6.1 Mutual Representations and Warranties. Each party represents and warrants to the other party that: (i) it has the full corporate right, power, and authority to enter into this Agreement; (ii) the person entering into this Agreement on behalf of the party is authorized to do so, including by clicking “I Accept”, or any other similar language,” in the event the Agreement is made available for electronic acceptance; (iii) the execution and performance of the obligations and duties of this Agreement by such party, do not and will not violate any agreement to which such party is a party or by which it is otherwise bound; and (iv) when executed and delivered (whether in hard copy or electronically) by such party, this Agreement will constitute the legal, valid and binding obligation of such party, enforceable against such party in accordance with its terms.

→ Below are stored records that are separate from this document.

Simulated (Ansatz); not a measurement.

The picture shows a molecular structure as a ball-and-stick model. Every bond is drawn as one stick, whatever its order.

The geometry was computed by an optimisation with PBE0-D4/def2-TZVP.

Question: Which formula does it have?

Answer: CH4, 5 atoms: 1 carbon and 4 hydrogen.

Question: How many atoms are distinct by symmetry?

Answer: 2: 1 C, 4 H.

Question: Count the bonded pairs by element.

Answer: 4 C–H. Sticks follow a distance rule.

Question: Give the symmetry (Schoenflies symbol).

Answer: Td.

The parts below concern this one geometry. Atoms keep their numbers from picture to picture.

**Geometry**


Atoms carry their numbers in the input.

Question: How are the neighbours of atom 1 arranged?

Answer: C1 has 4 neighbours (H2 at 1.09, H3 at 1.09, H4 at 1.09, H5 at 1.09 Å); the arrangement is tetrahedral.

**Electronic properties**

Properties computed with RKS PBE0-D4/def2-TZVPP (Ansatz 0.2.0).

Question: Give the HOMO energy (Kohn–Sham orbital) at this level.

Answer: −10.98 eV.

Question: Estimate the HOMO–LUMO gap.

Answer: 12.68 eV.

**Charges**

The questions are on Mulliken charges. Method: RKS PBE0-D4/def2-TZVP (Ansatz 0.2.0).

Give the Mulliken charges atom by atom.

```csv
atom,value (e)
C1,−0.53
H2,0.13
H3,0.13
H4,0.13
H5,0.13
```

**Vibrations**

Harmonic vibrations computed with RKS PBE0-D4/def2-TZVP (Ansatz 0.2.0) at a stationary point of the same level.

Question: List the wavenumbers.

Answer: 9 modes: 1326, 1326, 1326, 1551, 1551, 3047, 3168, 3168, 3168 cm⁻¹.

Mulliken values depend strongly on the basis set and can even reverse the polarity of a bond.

6.2 Additional Client Representations and Warranties. Client further represents and warrants to Rock My World, Inc. that:
(a) It will comply at all times with this Agreement and all other terms governing Client’s use of the Services;
(b) it has all necessary rights in the Client Rights to grant the licenses set forth herein and that neither the Client Rights nor Rock My World, Inc.’s use thereof, infringes, or will infringe, any Intellectual Property Rights or other proprietary rights of a third party, and that no fees or payments will be payable by Rock My World, Inc. to any third party for any Client Rights Used by Rock My World, Inc. pursuant to this Agreement; and
(c) a Site will comply with all applicable local, state, national and international laws and regulations, including without limitation, laws related to Intellectual Property Rights and other laws protecting proprietary rights, and all applicable export control laws and regulations and country-specific economic sanctions implemented by the United States Office of Foreign Assets Control.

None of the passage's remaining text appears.